Don’t Mess with Thyra

By Leslie Waggener

Image
Thyra Thomson at her desk, smiling
Thyra Thomson served Wyoming as secretary of state for 24 years. Courtesy Wyoming State Archives.

Thyra Thomson served as Wyoming’s Secretary of State for 24 years, from 1962 to 1987, the longest tenure in the state’s history. Most Wyomingites knew her as gracious, soft-spoken, and warm. A deputy who worked alongside her offered a more complete picture: “Your mother’s amazing. She can tell someone to go to hell, and they don’t even know the train has left the station.”

Her son Bruce, recalling these stories in oral history interviews recorded at the American Heritage Center between 2022 and 2026, described what that looked like in practice.

A businessman came to Thyra’s office seeking approval to register a security for sale in Wyoming. She told him her office had reviewed it and couldn’t approve it. He suggested they might come to an arrangement, one that would make the approval worth her while.

Thyra paused. She pressed her intercom. “Linda, could you come in here for a moment?” Her deputy, Linda Mosley, appeared. “I’d like you to meet my deputy, Linda Mosley,” Thyra said pleasantly. Then: “Would you kindly repeat your offer to me again?”

The man said he didn’t know what she was talking about.

“I think our business is finished,” Thyra said.

She would have pursued it had he repeated himself. But the point was made. “Mom was tough,” Bruce said. “She didn’t play around with people.”

In her role as Secretary of State, Thyra represented Wyoming before New York financial agencies that rated the state’s securities offerings. On one occasion, the agency was reluctant to grant Wyoming’s bonds the highest triple-A rating. Their manner, Bruce recalled, was patronizing, as though they needed to explain to the little lady from Wyoming how the system worked.

Thyra listened. Then she said: “Listen, fellas, it’s your decision, but if these securities don’t receive the highest triple-A rating, I’ll make certain your firm will never do business in the state of Wyoming again.”

They promptly agreed to the triple-A rating.

Image
A woman holds an American flag while standing in front of a large building draped with an enormous American flag.
Thyra Thomson on the Capitol grounds, where she served as Secretary of State longer than anyone in Wyoming history. Courtesy American Heritage Center.

Thyra served on Wyoming’s Prison and Pardon and Parole Board. At one hearing, a young prisoner began explaining why he deserved parole. “My family’s poor—” Thyra cut him off. “We don’t put people in prison because they’re poor.”

He tried again. “I lost my job—” She stopped him again. “We don’t put people in prison because they’re unemployed.”

Fearing his chances were gone, he blurted out the truth: “I wrote bad checks.”

“Don’t write any more bad checks,” Thyra said, “and you won’t have to come back here.” He was granted parole.

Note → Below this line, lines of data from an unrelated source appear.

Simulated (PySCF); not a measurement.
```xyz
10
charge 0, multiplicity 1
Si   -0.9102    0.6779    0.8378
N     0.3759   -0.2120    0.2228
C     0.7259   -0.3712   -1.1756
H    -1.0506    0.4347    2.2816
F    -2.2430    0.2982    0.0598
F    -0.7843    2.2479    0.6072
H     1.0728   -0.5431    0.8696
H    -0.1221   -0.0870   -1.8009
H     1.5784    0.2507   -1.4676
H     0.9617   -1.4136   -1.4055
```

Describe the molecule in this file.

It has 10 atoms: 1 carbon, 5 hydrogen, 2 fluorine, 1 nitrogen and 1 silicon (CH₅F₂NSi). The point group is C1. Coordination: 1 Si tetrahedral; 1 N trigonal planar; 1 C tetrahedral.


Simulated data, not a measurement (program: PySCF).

Thyra applied the same deliberate hand at home. When Bruce was a teenager, he was stopped for speeding in Fort Collins and, because he was a minor out of state, was taken into custody and put in a holding cell. In a panic, he called his mother at work.

“I'll make sure someone comes to get you out,” she told him.

An hour passed. Then two. Then three. After six hours, a Fort Collins attorney Thyra knew came in and signed for Bruce’s release.

When Bruce got home, he demanded to know why he’d had to sit in jail all afternoon. Thyra was unmoved. “What you think of an emergency for you,” she said, “is not necessarily an emergency for me.”

She had called her friend, Bruce realized later, and simply asked him to wait until the end of the day. “She was giving a lesson in responsibility,” he said. “And she was a great mom.”

The iron was always there. What changed was whether it was needed.

The oral history interviews with Bruce Thomson are held in the collections of the American Heritage Center, University of Wyoming, in Laramie. An interview with Thyra Thomson conducted by Mark Junge in 1993 is available at WyoHistory.org.